Develop, adapt and maintain computational health economic models

• 1: Template module
• 2: Provide end users with a simple and consistent syntax for using model modules
• 3: Author and share model modules
• 3.1: Authoring model data structures
• 3.2: Authoring model algorithms
• 3.3: Dissemating citable, documented and quality assured model module libraries
• 4: Partially automate maintenance of a modelling project's website

1 - Template module

library(ready4) 

Motivation

A potentially attractive approach to modelling complex health systems is to begin with a relatively simple computational model and to progressively extend its scope and sophistication. Such an approach could be described as “modular” if it is possible to readily combine multiple discrete modelling projects (potentially developed by different modelling teams) that each independently describe distinct aspects of the system being modelled.

Implementation

The ready4 facilitates modular model development by supplying a template module that enables model developers to avail of the encapsulation and inheritance features of Object Oriented Programming (OOP). The ready4 framework uses two of R’s systems for implementing OOP - S3 and S4. An in-depth explanation of R’s different class system is beyond the scope of this article, but is explored in Hadley Wickham’s Advanced R handbook. However, it is useful to know some very high level information about S3 and S4 classes:

• S4 classes are frequently said to be “formal”, “strict” or “rigorous”. The elements of an S4 class are called slots and the type of data that each slot is allowed to contain is specified in the class definition. An S4 class can be comprised of slots that contain different types of data (e.g. a slot that contains a character vector and another slot that contains tabular data).
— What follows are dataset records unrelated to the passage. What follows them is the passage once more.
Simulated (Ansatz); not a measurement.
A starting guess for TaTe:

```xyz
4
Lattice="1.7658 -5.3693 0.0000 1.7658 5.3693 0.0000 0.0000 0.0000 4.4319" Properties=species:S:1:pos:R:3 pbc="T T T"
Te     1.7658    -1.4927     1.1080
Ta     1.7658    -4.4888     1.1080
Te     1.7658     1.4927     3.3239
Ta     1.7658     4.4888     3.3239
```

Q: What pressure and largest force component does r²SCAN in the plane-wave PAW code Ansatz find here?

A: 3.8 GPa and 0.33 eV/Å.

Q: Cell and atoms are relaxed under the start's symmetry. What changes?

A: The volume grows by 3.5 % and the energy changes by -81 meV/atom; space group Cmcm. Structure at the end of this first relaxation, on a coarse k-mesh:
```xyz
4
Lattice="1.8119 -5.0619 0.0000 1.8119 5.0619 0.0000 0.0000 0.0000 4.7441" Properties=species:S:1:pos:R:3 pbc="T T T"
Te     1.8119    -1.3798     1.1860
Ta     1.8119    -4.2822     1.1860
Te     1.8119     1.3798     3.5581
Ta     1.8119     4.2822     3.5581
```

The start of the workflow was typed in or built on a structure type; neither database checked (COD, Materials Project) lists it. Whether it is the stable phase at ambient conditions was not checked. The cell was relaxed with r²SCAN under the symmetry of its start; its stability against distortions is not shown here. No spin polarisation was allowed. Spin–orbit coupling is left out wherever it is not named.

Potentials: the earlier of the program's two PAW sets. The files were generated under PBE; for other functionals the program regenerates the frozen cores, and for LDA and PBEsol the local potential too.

• S3 classes are often described as “simple”, “informal” and “flexible”. S3 objects attach an attribute label to base type objects (e.g. a character vector, a data.frame, a list), which in turn is used to work out what methods should be applied to the class.

Use

ready4 Model Modules

As we use the term, a “model module” is comprised of both a data-structure (an S4 class) and the algorithms (or “methods”) that are associated with that data-structure. Model modules can be created from a template - the ready4 package’s Ready4Module class.

We can create an object (X) from the Ready4Module template using the following command.

X <- Ready4Module()

However, if we inspect X we can see it is of limited use as it contains no data other than an empty element called dissemination_1L_chr.

str(X)
#> Formal class 'Ready4Module' [package "ready4"] with 1 slot
#>   ..@ dissemination_1L_chr: chr NA

The Ready4Module class is therefore not intended to be called directly. Instead, the purpose of Ready4Module is to be the parent class of other model modules. Prototype tools for authoring modules from this template are described here.

ready4 Model Sub-modules

In ready4, S3 classes are principally used to help define the structural properties of slots (elements) of model modules and the methods that can be applied to these slots. S3 classes created for these purposes are called sub-modules.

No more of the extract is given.